It is not clear whether the Franco-Spanish-Luxembourg group will come to a definitive decision.

india Updated: May 21, 2006 10:39 IST
Agence France-Presse
Agence France-Presse

The ball was in Arcelor's court on Sunday as the steel manufacturer's board prepared to respond to a sweetened 25.8 billion-euro ($32.9 billion) offer from rival Mittal Steel.

Arcelor's board of directors were due to meet in Luxembourg at 3:00 pm (1300 GMT) on Sunday to study the details of the improved offer made on Friday by Mittal, the biggest steelmaker worldwide in terms of volume.

But it is not clear whether the Franco-Spanish-Luxembourg group will come to a definitive decision. Arcelor "does not have all the official documents" laying out the new offer, a source close to the proposed deal said.

Even if it does issue a statement at the end of the day, it could be a few days before Arcelor's board gives its recommendations to shareholders.

For nearly four months, the group's board has been doing all it can to dissuade them from succumbing to Mittal's advances, and there is little chance that the improved offer will be enough to convince the directors to accept a tie-up.

"Arcelor still believes a coming together of the two companies is not a convincing proposal," a source close to the group said on Saturday.

Moreover, the leaders of the group have always insisted an all-cash offer is a pre-condition to talks with Mittal.

On Friday, Mittal raised its bid for Arcelor to 25.8 billion euros, or 37.74 euros a share, up from 18.6 billion euros, and said that if the bid succeeded the family would hold about 45.0 per cent of the new entity -- a smaller proportion than previously envisaged.

The world's biggest steel company announced the move just a day after its initial takeover bid became official. The earlier bid was announced at the end of January and rejected by Arcelor.

Indian businessman Lakshmi Mittal on Friday declared his "absolute determination" to secure a deal to buy Arcelor. The revised offer is aimed both at answering the criticisms of shareholders, who judged the earlier offer too low, and at assuaging the concerns of France, Luxembourg and Spain about the flagship of Europe's steel industry falling into foreign hands.

Friday's announcement also increased the cash element of the offer, from 25 per cent to 29.4 per cent of the total, with the remainder in shares.

Many shareholders have balked at the idea of accepting shares in a company that is still not well known, and whose management structure is considered opaque.

Under the revised terms, Arcelor shareholders would be able to choose between accepting Mittal shares or cash, up to an overall limit of 7.6 billion euros, or a combination of the two.

Arcelor responded to the original bid by saying it would increase its 2005 dividend from 1.2 euros a share to 1.85 euros. Mittal has built its takeover bid on a proposed dividend of 0.8 euros.

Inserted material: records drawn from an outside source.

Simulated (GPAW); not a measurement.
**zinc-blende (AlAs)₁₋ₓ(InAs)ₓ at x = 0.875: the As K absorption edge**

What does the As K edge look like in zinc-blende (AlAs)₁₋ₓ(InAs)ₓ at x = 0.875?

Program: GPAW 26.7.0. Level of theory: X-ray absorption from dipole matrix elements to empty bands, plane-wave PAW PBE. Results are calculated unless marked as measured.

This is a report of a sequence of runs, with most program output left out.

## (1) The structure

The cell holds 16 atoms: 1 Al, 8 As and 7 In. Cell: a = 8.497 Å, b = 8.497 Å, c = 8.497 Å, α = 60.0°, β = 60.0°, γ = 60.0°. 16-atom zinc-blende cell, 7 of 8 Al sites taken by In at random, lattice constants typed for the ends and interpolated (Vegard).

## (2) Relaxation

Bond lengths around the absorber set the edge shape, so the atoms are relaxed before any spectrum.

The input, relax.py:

Arcelor also said it would return at least five billion euros to its shareholders via a massive share buy-back representing 25per cent of its capital. Analysts value the group at between 25 billion euros and 30 billion euros.

"Yes, the offer has been improved, but Arcelor will determine whether, for its shareholders, it comes close to the value of the group," said a source close to the proposed deal. "At the moment, Mittal is at the bottom end."